The crop season was the variable that most influenced grape yield and must quality in both cultivars (Figure 2 and Figure 12). This was mainly due to climate variables such as temperature and solar radiation that both directly or indirectly affected growth, grape yield and grape must and even wine quality [38]. The high temperatures that occurred between veraison and harvest (November–January) may have contributed to the increase in the TSS values in the must in both cultivars, in relation to the leaf K concentration, especially in the leaves collected at flowering (Figure 4a and Figure 5a). The intense insolation of the study region contributes to the berries ripening and increase of sugars [39,40]. Furthermore, in warmer climates, such as the location of the present study, the accumulation of K⁺ ions increases during grape ripening, thus causing excessive neutralization of organic acids [40,41]. The reduction in TTA values may be caused by degradation of organic acid due to intense fruit respiration because of the high temperatures. Thus, the values of must acidity in warm climatic regions are usually low [7,42]. In addition, frequent precipitation can potentiate nutrient losses, such as K, especially by surface runoff [43,44], especially in places with frequent intense rainfall, as observed in the region of the present study.

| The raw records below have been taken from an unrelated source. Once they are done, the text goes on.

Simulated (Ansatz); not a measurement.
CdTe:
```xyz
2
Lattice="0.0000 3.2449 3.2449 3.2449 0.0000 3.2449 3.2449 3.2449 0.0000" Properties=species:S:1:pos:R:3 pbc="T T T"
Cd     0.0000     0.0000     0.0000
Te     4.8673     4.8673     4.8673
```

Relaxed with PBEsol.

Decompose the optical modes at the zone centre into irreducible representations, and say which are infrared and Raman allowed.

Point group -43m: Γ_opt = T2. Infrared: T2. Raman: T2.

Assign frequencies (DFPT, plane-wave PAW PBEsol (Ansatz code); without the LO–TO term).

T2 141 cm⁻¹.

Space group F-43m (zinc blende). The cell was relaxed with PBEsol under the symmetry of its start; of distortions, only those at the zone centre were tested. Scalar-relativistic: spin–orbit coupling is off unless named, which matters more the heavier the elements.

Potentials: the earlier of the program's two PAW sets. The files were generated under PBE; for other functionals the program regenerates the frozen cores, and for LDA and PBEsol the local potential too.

The CLs established for K in leaves collected at flowering and veraison in relation to grape yield were similar between ‘Chardonnay’ and ‘Pinot Noir’. However, the CL values of K in the leaves collected at flowering and veraison were greater than 16.0 g K kg⁻¹, which was established as adequate by the official fertilization recommendation for grapevines in the southern region of Brazil [11,45]. The CL values of K in the leaves were greater than 12 g K kg⁻¹ which is considered as adequate by Rozane et al. [46], in a study carried out in Brazil. In addition, the CL values of K in the leaves collected at veraison were higher than the K concentrations proposed as adequate (0.50–1.0%) by [47,48], in Washington state, USA. Usually, recommendation guidelines report values of leaf nutrients [11,48] close to the results obtained in isolated studies. The CL of K in the leaves was higher at flowering than at veraison, probably because, in the first vegetative phase, intense cell division and elongation are observed with a consequent increase in leaf dry matter becoming a higher sink for nutrients, such as K ([9,49]. On the other hand, at veraison, part of the leaf-resident K could be redistributed easily to other annual organs with intense cell division and elongation, such as berries of grape clusters [50]. The K redistribution inside the plant happens easily because the K inside the plant is not in the form of K⁺ and is not linked to other compounds [51].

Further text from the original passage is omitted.